It is known (citation) that, given an irreducible polynomial $f(x)\in\mathbb Q[x],$ the expected number of roots of $f(x)\pmod p$ is $1$ as $p$ varies over the primes.
What is known about the variance?
For example, I am not totally convinced that it will come out nicely.
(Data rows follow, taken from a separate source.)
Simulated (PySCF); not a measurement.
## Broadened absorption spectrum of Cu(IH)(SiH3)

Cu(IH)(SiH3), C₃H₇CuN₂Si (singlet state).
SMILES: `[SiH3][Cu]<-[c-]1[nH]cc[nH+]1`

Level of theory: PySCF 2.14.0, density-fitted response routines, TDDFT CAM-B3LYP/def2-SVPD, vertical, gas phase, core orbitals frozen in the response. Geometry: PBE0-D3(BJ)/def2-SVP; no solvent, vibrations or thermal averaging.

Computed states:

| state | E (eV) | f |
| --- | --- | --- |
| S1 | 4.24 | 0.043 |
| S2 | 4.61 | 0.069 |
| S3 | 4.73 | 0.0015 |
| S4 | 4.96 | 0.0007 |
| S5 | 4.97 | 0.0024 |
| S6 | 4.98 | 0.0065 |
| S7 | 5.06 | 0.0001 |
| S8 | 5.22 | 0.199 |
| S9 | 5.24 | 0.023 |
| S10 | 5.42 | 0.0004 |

One approach (that works to compute the expected value) is to translate everything into algebra. Namely, Dedekind-Kummer says that, for all but finitely many primes $p,$ the number of roots of $f(x)\pmod p$ is equal to the number of degree-$1$ primes in the prime factorization of $p\mathcal O_{\mathbb Q(\alpha)},$ where $\alpha\in\mathbb C$ is some root of $f(x).$
Now let $K=\mathbb Q(\alpha)$ and $L$ be the splitting field of $f(x)$ with $G:=\operatorname{Gal}(L/\mathbb Q)$ and $H:=\operatorname{Gal}(L/K).$ We can then count the number of roots of degree-$1$ primes dividing $p\mathcal O_K$ (for unramified primes) by choosing a Frobenius $\varphi_p\in\operatorname{Gal}(L/\mathbb Q)$ for $p$ and then counting the number of cosets $H\sigma\in H\backslash G$ such that $$H\sigma=H\sigma\varphi_p.$$ Putting everything together, the number of roots of $f(x)\pmod p$ is $$\#\{H\sigma\in H\backslash G:H\sigma=H\sigma\varphi_p\}.$$ Plugging this into the expected value computation and then using Chebotarev's theorem finishes the statement after an application of Burnside's lemma. However, I think something more sophisticated than Burnside's lemma is necessary to compute this variance.